|For Matsuzaka, uniform number is no small matter||08.25.10 at 1:19 am ET|
Even before Johnny Damon’s declaration that he intended to exercise his right to veto a deal to Boston, it was clear that he would not be wearing No. 18 for the Red Sox again this year.
It is not just that Daisuke Matsuzaka wears Damon’s old uniform. The number actually harbors tremendous significance for the member of the Red Sox rotation, to the point where his right to wear it was written into the six-year, $52 million deal he signed with the Sox in December 2006.*
“Growing up, I played baseball with the goal of one day wearing number 18 as a professional ballplayer,” Matsuzaka said through translator Masa Hoshino yesterday. “When I signed with the Red Sox, I wanted to keep wearing the same number I had always worn, and the number was available. I’ve never worn another number since I went pro, even in international competition.
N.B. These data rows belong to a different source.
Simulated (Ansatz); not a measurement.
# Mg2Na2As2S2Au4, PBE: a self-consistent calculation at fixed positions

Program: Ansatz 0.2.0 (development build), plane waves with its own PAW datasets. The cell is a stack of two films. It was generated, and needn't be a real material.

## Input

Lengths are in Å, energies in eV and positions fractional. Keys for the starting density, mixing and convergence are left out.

“In Japan, the ace gets to wear number 18,” he continued. “I know that 18 isn’t considered an ‘ace number’ here in the U.S., but for me personally, I wear the number with pride, and I always try to push myself to be a pitcher worthy of the number.”
The roots of “18” as an “ace number” in Japan, Matsuzaka explained, stem from the legendary Yomiuri Giants. From 1965-73, the Giants won nine straight championships, spearheaded by legendary hitters Shigeo Nagashima and Sadaharu Oh.
But during that time, Tsuneo Horiuchi – who debuted in 1966 – was the dominant mound presence for the Giants. He won the Sawamura Award (recognizing the best pitcher in the NPB) twice during the dynasty. He was known for his irreverence and willingness to challenge his elders, and helped to make the number 18 that he wore iconic.
But Matsuzaka was too young to see Horiuchi pitch. Instead, it was Horiuchi’s successor as the Giants ace who captivated the young Matsuzaka.
“When I was growing up, Masumi Kuwata, who later pitched for Pittsburgh, wore number 18 as the Giants’ ace,” Matsuzaka explained. “As I watched him, it became my goal to wear 18 if I ever became a professional baseball player.”
Kuwata was the Giants ace for much of his 20-year career in the NPB, and he inherited the No. 18. The number is treated with reverence.
“Right now, for example, no one in the Giants’ roster is wearing number 18, because no one is considered worthy,” said Matsuzaka. “That’s how much weight the number has in Japan.”
Insofar as it was a lifelong goal for Matsuzaka to wear the number, and he has spent his entire professional career trying to honor its tradition, it is nearly impossible to imagine him sacrificing it for anyone, including a former Sox icon. That is no slight against Damon, of course.
“I think he’s an aggressive hitter and a great baseball player,” Matsuzaka said of Damon.
But a No. 18? Not on a team on which Matsuzaka can carry on the torch of a number that carries such great symbolism, not just for his personal career but also for his country.
* – While Matsuzaka’s contract clause entitling him to a uniform number is rare, it is not unique. Barry Zito‘s deal with the Giants entitles him to the number 75, while Kenshin Kawakami‘s deal with the Braves guaranteed him the number 11.